The reason I don’t take pictures of the inside of my house is not because more often than not it’s messier than I’d prefer. Though clutter and prolonged disarray still drives me nuts at certain times, I’ve mostly gotten used to things like an extra old and needing tuned piano sitting in the living room from someone giving us one before moving. I don’t like taking pictures inside because most of the time the lighting looks dingy to me.
Come evening though, the sunset fixes this. For about a half an hour in the pre-dusk time frame, the light is far enough down to make into the northwest facing window. At the same time the sun is still high enough to light up the trees on the other side of the house. It was during this time when I sat down, and thoughtlessly stared out of both of the side windows. Dad and the kids were gone for the evening at a family supper. I normally go to the family gatherings, but tonight I asked to stay home and be alone, to be able to work on sorting and cleaning in the quiet time and space.
I stared out the windows until the thoughts came back. When they did, I picked up the book beside me and opened to a picture of ginger on a cutting board. It came from a book that I’d bought for my daughter for our first full school year of homeschooling. I’d picked out books, or “electives”, for each of the older kids, with each book containing way more pages and projects than I could ever individually get to with each of the children in a year. Though they didn’t get used in the way I imagined, they do get used, and even used by the kids. Though always somewhat tainted with the stain of pain and longing, it still brings me joy to sit down and look at them.

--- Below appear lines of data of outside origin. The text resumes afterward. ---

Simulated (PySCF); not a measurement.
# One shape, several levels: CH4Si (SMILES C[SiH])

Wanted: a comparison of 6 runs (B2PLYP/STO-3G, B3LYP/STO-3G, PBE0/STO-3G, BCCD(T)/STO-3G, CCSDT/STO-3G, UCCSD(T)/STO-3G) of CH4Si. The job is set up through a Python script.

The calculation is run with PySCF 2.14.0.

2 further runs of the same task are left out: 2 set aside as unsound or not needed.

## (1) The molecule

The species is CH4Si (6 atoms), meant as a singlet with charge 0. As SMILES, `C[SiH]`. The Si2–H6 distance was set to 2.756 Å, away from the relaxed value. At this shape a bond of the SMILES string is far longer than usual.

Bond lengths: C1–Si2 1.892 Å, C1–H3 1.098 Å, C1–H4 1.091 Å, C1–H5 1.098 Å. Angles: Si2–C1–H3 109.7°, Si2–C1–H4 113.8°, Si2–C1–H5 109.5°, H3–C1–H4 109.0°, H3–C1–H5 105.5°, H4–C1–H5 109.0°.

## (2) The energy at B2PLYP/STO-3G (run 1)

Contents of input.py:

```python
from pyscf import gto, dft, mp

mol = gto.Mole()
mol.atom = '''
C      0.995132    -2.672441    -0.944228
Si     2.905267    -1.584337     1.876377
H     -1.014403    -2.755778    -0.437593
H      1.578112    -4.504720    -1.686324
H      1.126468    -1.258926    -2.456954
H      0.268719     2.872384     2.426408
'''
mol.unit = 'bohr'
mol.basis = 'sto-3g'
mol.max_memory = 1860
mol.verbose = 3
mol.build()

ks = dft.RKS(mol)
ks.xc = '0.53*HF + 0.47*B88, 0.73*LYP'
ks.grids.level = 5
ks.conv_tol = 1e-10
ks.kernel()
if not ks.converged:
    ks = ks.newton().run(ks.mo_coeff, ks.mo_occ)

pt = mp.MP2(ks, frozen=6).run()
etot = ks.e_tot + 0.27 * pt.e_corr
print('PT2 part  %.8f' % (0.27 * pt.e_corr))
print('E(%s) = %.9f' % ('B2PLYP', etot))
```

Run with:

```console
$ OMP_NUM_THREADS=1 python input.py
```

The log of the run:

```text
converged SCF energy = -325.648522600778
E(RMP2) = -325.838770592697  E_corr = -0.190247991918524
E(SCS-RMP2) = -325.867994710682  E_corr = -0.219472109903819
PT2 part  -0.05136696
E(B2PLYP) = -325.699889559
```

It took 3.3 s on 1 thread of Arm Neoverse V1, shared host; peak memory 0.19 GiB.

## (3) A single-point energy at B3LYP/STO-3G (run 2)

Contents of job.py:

When I got up from the couch I got down on the floor and started sorting papers and last year’s school books, making piles of books I’m still keeping and old used workbooks that can now be stacked and thrown away. I came across an envelope that my aunt had sent me from a time when she too had been sorting through stuff. In the envelope were pictures that I didn’t know what to do with either. There was also a funny thank-you note from me and my sisters for a time when she’d taken us all to Cape Cod. We thanked her for the trip, but most memorable apparently, were the late night talks we’d had in the motel. I’d forgotten that two big things I’d learned from her on that trip were “happiness is a choice” and “don’t sweat the small stuff”.
I remember thinking my aunt’s advice always sounded so secular. Weren’t we all supposed to be trusting in the Lord or casting all of our cares on Jesus? I have always struggled to like the word “choice”, as it implies we have control over things in a world where there are way too many things that are out of our control. It seems to me now like the perfect advice. Not only does the small stuff often bring happiness, I like it that happiness isn’t just something we can want but not have, but something we can choose.